Five candidates are in contention, but the two likeliest to move to a June runoff are the ones Wall Street most loves, and the one it most fears, amid increasing polarization in the country of 50 million.

Ivan Duque, a protege of former President Alvaro Uribe, and an advocate of cutting corporate taxes and a backer of Big Oil, had 42-per-cent support in the most recent poll released May 20th. He was followed by 30 per cent for Gustavo Petro, a former guerrilla and mayor of Bogota who wants to reduce the country’s dependence on hydrocarbons, redistribute land and develop new export markets such as avocados.

“Colombia’s economic model is under discussion,” said Munir Jalil, Citibank’s chief economist for the Andean region. “Gustavo Petro wants to finds substitutes for oil and coal, while Duque just wants to complement them with other exports.”
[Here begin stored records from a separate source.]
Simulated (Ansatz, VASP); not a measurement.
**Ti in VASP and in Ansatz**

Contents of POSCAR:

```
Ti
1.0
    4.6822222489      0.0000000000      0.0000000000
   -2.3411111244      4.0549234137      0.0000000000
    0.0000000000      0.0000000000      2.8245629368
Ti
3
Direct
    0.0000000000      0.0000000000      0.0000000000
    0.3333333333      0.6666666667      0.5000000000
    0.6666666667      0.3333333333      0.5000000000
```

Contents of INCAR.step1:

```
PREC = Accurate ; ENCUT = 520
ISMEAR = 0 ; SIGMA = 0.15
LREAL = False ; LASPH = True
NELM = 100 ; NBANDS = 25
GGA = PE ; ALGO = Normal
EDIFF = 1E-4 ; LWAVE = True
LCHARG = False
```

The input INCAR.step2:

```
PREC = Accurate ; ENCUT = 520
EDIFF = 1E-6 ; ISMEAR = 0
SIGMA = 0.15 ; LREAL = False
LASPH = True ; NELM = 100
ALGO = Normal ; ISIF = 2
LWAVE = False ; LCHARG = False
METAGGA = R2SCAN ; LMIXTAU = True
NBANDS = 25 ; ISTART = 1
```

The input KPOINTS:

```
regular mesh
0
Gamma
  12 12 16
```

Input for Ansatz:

Polling stations opened at 8 a.m. and close at 4 p.m. local time, with results expected early evening. If none of the candidates gets a majority, there’ll be a run-off vote on June 17.

Ecopetrol shares

Mr. Duque, 41, campaigned against the 2016 peace accord with Marxist rebels, saying it was too lenient to those with blood on their hands. He’s expected to do what he can to dismantle it while Mr. Petro, 58, backs the deal.

The other contenders are considered more centrist and include Sergio Fajardo, a former math professor and mayor of Medellin, and German Vargas Lleras, who has a strong party machinery getting the vote out for him, even though the most recent poll only gave him 7-per-cent support.

“You’ll see the market get nervous if Petro reaches 30 per cent or more of the vote in the first round,” said Carlos Enrique Rodriguez, director of equity research at Ultraserfinco in Bogota. If this happened, the peso would weaken and the stock market would drop, he said.

Ecopetrol, the state-controlled oil company that Mr. Petro has said he would like to convert into a solar power company, would probably see its shares drop, he added. At the same time, if Mr. Duque wins outright in the first round, or if Mr. Petro fails to make the second round, many analysts expect to see a rally in Colombian assets.

Weak economy

Last year the economy grew at its weakest pace since the global financial crisis, as consumer confidence slumped and the government’s highway-building program stalled following a corruption scandal.

The government’s peace process with the Revolutionary Armed Forces of Colombia, or FARC, has also run into trouble. The guerrillas handed over their weapons last year, and relaunched themselves as a legal political party, but the areas they abandoned were swiftly taken over by drug-trafficking gangs, and dissident FARC members disaffected with the peace process.

Production of coca, the raw material for making cocaine, more than tripled between 2012 and 2016, fuelling violence in the countryside where it is grown.

Whoever wins, and takes office in August, will also need to deal with the implications for Colombia of the collapse of the Venezuelan economy. It has created the biggest migration crisis in Colombia’s history, as hundreds of thousands cross the border each month, straining public services such as health care and schooling.